Just down the road, about 10 miles according to my iPhone, a similar scene was playing out simutaneously. This one hosted by the head of the ASD, Chris Barbic. Barbic didn’t attempt to hide his disdain for elected school board officials. He’s a big fan of appointments. When Ms. Speering confronted the ASD about their same fallacies he was downright disrespectful to her. The council woman for the district later pointed out that that’s not how we do things in Nashville. His response? Well she gave out my phone number, acting like a petulant child. Barbic once told me that he answered to elected state officials. Recently he’s stated that he could take all of the schools in the lower 5% if he desired and no one could stop him. Seems like he doesn’t feel as if he has answer to anyone anymore. Perhaps his state bosses need to look closer at that statement in the spring. Hubris brought down his comer boss, its important to remember Ibsen. The sins of the father often follow the son

This leads me to the most disturbing revelation of the evening. The so-called reformers, and the members of the ASD have so set the tone of the conversation and the language, that the conversation is centered about the size of the numbers and whether they are big enough or not. We are arguing over the scores as if they are just points on a map. Lost is the fact that these numbers are actually living breathing children reduced to a single data point. Why in god’s name, if you say you truly care for a child, would you want them summed up by a simple number based on a single test. My child is much more complex then that and I would argue that yours is as well.

I thought about this on the way home. It really struck me how immoral it all was. I thought about the parents that showed up. I thought about the children in attendance that interacted with teachers that sacrificed time with their own families to support this institution. I thought about community members impassioned enough to take time out of their schedule and show up even though they may not have kids enrolled in public school. I thought about the heartfelt stories told by alumni and what the school meant to them. All of that is wiped from the equation and is reduced to a single data point that translates into a passing or failing school. That’s criminal.

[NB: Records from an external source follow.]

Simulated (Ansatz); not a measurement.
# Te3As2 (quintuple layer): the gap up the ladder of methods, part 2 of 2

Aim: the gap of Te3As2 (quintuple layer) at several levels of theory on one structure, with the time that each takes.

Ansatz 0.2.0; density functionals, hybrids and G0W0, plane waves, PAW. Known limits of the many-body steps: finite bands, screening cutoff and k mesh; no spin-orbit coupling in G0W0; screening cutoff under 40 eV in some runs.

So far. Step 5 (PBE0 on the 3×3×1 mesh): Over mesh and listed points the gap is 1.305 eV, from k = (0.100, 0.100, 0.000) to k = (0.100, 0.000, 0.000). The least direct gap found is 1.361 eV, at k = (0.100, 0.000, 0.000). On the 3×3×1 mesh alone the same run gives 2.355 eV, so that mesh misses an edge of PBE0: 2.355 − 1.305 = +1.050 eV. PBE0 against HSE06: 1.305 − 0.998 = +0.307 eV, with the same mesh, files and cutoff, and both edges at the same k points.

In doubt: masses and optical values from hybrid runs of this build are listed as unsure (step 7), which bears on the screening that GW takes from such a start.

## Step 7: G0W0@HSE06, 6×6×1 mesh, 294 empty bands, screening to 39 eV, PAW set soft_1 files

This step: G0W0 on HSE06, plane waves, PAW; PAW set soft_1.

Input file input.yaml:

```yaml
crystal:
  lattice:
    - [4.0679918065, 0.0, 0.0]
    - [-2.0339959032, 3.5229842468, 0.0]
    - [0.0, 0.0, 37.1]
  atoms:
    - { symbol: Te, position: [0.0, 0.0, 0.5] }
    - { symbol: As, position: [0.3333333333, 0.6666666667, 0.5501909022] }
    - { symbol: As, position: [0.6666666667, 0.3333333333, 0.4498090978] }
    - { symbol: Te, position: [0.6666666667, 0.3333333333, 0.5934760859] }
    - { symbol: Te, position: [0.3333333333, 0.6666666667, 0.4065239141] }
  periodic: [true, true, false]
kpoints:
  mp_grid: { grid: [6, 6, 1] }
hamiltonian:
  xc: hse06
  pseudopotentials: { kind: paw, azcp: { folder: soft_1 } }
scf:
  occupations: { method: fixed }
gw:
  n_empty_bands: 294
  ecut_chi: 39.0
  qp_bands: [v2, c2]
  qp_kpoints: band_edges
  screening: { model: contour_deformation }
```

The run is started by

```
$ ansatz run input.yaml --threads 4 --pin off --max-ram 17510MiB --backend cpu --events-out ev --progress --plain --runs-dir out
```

When Chris Barbic as head of the ASD says “I’m just here to make a bad school better” and chooses to ignore all the factors that go into that school, that’s immoral. When teachers tell me that the ASD representatives who toured the school were more interested in the property then the actual students, that’s immoral. When you refuse to provide adequate translators to parents who are going to be affected by your actions, that’s immoral. I also believe, when you stand and preach about how every dollar goes to the child yet you draw a salary of 200k from working with kids that live in poverty, that’s immoral. The whole process is predatory and immoral.

I’ll be honest with you. I consider quitting this fight on a daily basis. It makes me nuts. It impacts my home life. It takes time away that I could be spending with my family and truth be known, we have other options. Then on a day like today, when I go read to my child’s class at a school that because of demographics could be labeled a failing school, it becomes crystal clear again. When I look out at all those kids who are all facing their own individual challenges that reformers expect them to overcome alone or they’ll label failures, I remember. Going to this school is going to make my children better people and their presence is going  to make those children better people. I owe it to my children to give them that chance.

A former head of TFA Nashville once said to me that its important to remember that children of color are not in a classroom to be my child’s sociology experiment. I bought into that at first and then as I thought about it, I realized, that’s hogwash. That kid is certainly there to be my child’s sociology experience and my child is there to be their sociology project because that’s how the world looks and children need to learn to navigate it together. They need to learn to read and write, add and subtract, negotiate and compromise together. There is more to being career and college ready then the measurable and that’s what reformers fail to acknowledge about our challenged schools. So Achievement School District keep on trying to gaslight, because this Dad, he made a promise to his kids and every kid. As the spouse of a teacher I also made a promise to fight for her right  to utilize the skills thats she’s worked so hard to develop to help all children reach their full potential. I plan on keeping those promises.